A NORTH Wales Council is set to reclaim £47,988.50 in housing benefit paid to a landlord over a 12-month period.
Earlier this year, Mark Thorogood of Townsend House, Beaumaris was convicted of failing to licence his properties as HMOs. Landlords who operate a House of Multiple Occupation (HMO) without a licence may have to repay housing benefit.
Conwy County Borough Council applied for a Rent Repayment Order to reclaim money paid to Mark Thorogood in housing benefit; the application related to six properties in Llandudno and amounted to almost £48,000.
The Residential Property Tribunal Wales assessed the case at a hearing in St Asaph on 7 October 2015 to determine whether a Rent Repayment Order should be awarded and the value of repayment.
The panel were satisfied that the Council had complied with the legal requirements before making the application to the Residential Property Tribunal. Mr. Thorogood confirmed that the Authority had acted correctly.
Mr Thorogood has until noon on Friday, 12th February 2015 to pay the money back to Conwy County Borough Council.
Cllr Philip Evans, Conwy’s Cabinet Member for Regulation, said, “We believe this is the largest Rent Repayment Order to be awarded in Wales and the third largest in England and Wales.

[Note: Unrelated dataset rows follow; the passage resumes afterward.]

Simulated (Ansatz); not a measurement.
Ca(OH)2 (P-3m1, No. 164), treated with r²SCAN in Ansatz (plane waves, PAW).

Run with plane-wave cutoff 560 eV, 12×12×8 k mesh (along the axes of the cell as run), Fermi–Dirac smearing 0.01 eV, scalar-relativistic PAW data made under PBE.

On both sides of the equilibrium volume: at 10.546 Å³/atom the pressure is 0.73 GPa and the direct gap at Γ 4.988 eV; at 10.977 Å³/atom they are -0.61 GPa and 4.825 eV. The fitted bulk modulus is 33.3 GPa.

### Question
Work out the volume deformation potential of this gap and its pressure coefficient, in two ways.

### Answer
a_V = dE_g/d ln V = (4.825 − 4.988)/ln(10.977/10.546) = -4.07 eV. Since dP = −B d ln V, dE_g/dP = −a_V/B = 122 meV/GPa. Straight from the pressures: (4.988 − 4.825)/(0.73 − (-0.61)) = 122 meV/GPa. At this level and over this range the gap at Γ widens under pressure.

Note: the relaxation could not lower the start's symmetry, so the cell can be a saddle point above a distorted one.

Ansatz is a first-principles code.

“Licensing of Houses in Multiple Occupation (HMO) is important because it raises management, safety and amenity standards, thereby protecting both the tenants and the local community. Poor standards in rented properties can have adverse effects on neighbourhoods and spoil the quality of life for others.
“This case should send a clear message to all landlords that we will take action if they fail to apply to licence an HMO, and we will seek to recover housing benefit paid when they were operating an HMO outside the law.”